Cannot process xml files using xml input stage.

Post questions here relative to DataStage Enterprise/PX Edition for such areas as Parallel job design, Parallel datasets, BuildOps, Wrappers, etc.

Moderators: chulett, rschirm, roy

Post Reply
san0907
Participant
Posts: 9
Joined: Thu Jun 25, 2009 1:19 am

Cannot process xml files using xml input stage.

Post by san0907 »

Hi,

I cannot parse xml files of below format using xml input stage.Job is running fine and no output written
to the file.I have included namespace declaration and repetition key element.

<table1><Detail_Collection><Detail mkt_val_eur="0" rating="N/A" issuer="N/A" master_issuer="N/A" /><Detail mkt_val_eur="222" rating="N/A" issuer="N/A" master_issuer="N/A" /></Detail_Collection></table1>

my xpath expressions created from xml data importer is below

/ns1:table1/ns1:Detail_Collection/ns1:Detail/@mkt_val_eur
/ns1:table1/ns1:Detail_Collection/ns1:Detail/@rating
/ns1:table1/ns1:Detail_Collection/ns1:Detail/@issuer
/ns1:table1/ns1:Detail_Collection/ns1:Detail/@master_issuer

Job design

External source stage----->xml input stage------>Sequential File

Am i missing something?Could you please help me out on this?
Thanks and Regards
Sana
eostic
Premium Member
Premium Member
Posts: 3838
Joined: Mon Oct 17, 2005 9:34 am

Post by eostic »

With namespace issues it's sometimes hard to say what might be at issue. ..... first, I'd test by trying to remove the default namespace from the header [if one exists....probably is something like xmlns="http://....."] and also remove the ns1: from your xpath statements. This will at least tell you if your xpath is valid for the document you are trying to read.
Ernie Ostic

blogit!
<a href="https://dsrealtime.wordpress.com/2015/0 ... ere/">Open IGC is Here!</a>
san0907
Participant
Posts: 9
Joined: Thu Jun 25, 2009 1:19 am

Post by san0907 »

Thanks eostic for your reply.

I removed the default name space from the header and ns1: from my xpath statements.Still i couldn't able to parse the xml document.

Is there any other alternative to read this file?Please let me know

Thanks in advance

sana
Thanks and Regards
Sana
chulett
Charter Member
Charter Member
Posts: 43085
Joined: Tue Nov 12, 2002 4:34 pm
Location: Denver, CO

Post by chulett »

Please post your 'new' XPath Expressions and a sample of the edited input XML, please.
-craig

"You can never have too many knives" -- Logan Nine Fingers
san0907
Participant
Posts: 9
Joined: Thu Jun 25, 2009 1:19 am

Post by san0907 »

Hi,

Below is the modified xml file and xpath expressions.Thanks.
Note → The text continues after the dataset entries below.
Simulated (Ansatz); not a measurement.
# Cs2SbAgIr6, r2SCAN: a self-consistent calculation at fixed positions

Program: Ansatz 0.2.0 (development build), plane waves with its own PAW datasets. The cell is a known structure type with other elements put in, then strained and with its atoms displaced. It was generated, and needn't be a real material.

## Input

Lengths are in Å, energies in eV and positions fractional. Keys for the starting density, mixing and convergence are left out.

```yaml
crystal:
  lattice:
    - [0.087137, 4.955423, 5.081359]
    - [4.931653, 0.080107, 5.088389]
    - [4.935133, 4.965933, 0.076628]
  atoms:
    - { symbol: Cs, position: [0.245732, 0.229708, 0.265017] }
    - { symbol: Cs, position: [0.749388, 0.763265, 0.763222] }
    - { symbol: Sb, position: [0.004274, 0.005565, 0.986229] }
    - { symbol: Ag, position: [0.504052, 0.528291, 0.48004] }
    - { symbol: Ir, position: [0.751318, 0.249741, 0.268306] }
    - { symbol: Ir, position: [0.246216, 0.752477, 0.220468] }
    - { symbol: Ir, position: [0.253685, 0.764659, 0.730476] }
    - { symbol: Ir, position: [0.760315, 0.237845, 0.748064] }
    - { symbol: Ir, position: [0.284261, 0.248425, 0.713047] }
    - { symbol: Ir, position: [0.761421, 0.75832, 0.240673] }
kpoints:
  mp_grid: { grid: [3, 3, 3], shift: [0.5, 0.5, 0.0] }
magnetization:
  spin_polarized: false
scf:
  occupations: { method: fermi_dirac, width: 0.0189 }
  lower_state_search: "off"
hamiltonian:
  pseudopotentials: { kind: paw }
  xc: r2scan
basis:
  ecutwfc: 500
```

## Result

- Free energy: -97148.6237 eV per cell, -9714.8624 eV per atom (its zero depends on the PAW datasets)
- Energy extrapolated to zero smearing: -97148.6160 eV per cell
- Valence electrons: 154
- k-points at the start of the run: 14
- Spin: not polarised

<?xml version="1.0" encoding="utf-8"?><Report p1:schemaLocation="usrep http://r/RS01?%2fExposure+Reports%2fusR ... chema=True" Name="usRep" textbox22="Valuation Date: May 19, 2009"><table1><Detail_Collection><table1><Detail_Collection><Detail mkt_val_eur="0" rating="N/A" issuer="N/A" master_issuer="N/A" /><Detail mkt_val_eur="222" rating="N/A" issuer="N/A" master_issuer="N/A" /></Detail_Collection></table1></Report>


/Report/table1/Detail_Collection/Detail/@mkt_val_eur
/Report/table1/Detail_Collection/Detail/@rating
/Report/table1/Detail_Collection/Detail/@issuer
/Report/table1/Detail_Collection/Detail/@master_issuer
Thanks and Regards
Sana
jgreve
Premium Member
Premium Member
Posts: 107
Joined: Mon Sep 25, 2006 4:25 pm

xml fun - can it get any better?

Post by jgreve »

[edit]some cleaup[/edit]
san0907 wrote:Hi,

Below is the modified xml file and xpath expressions.Thanks.

<?xml version="1.0" encoding="utf-8"?><Report p1:schemaLocation="usrep http://r/RS01?%2fExposure+Reports%2fusR ... chema=True" Name="usRep" textbox22="Valuation Date: May 19, 2009"><table1><Detail_Collection><table1><Detail_Collection><Detail mkt_val_eur="0" rating="N/A" issuer="N/A" master_issuer="N/A" /><Detail mkt_val_eur="222" rating="N/A" issuer="N/A" master_issuer="N/A" /></Detail_Collection></table1></Report>


/Report/table1/Detail_Collection/Detail/@mkt_val_eur
/Report/table1/Detail_Collection/Detail/@rating
/Report/table1/Detail_Collection/Detail/@issuer
/Report/table1/Detail_Collection/Detail/@master_issuer
This is timely for me - I'm building some xpath expresions for
an XML Input stage myself, and have been experiencing the joys
of XML and NameSpaces. Based on the example XML and the xpath
expressions in your last post, here are the summary points for you.

John G.


<free_advice_summary>
1) don't use broken xml.
2) use the XML In Reject link
3) start with the simplest xpath possible
</free_advice_summary>

Note that I find the xml processing in Datastage to be crippled at best.
It is tedious and error prone to work with.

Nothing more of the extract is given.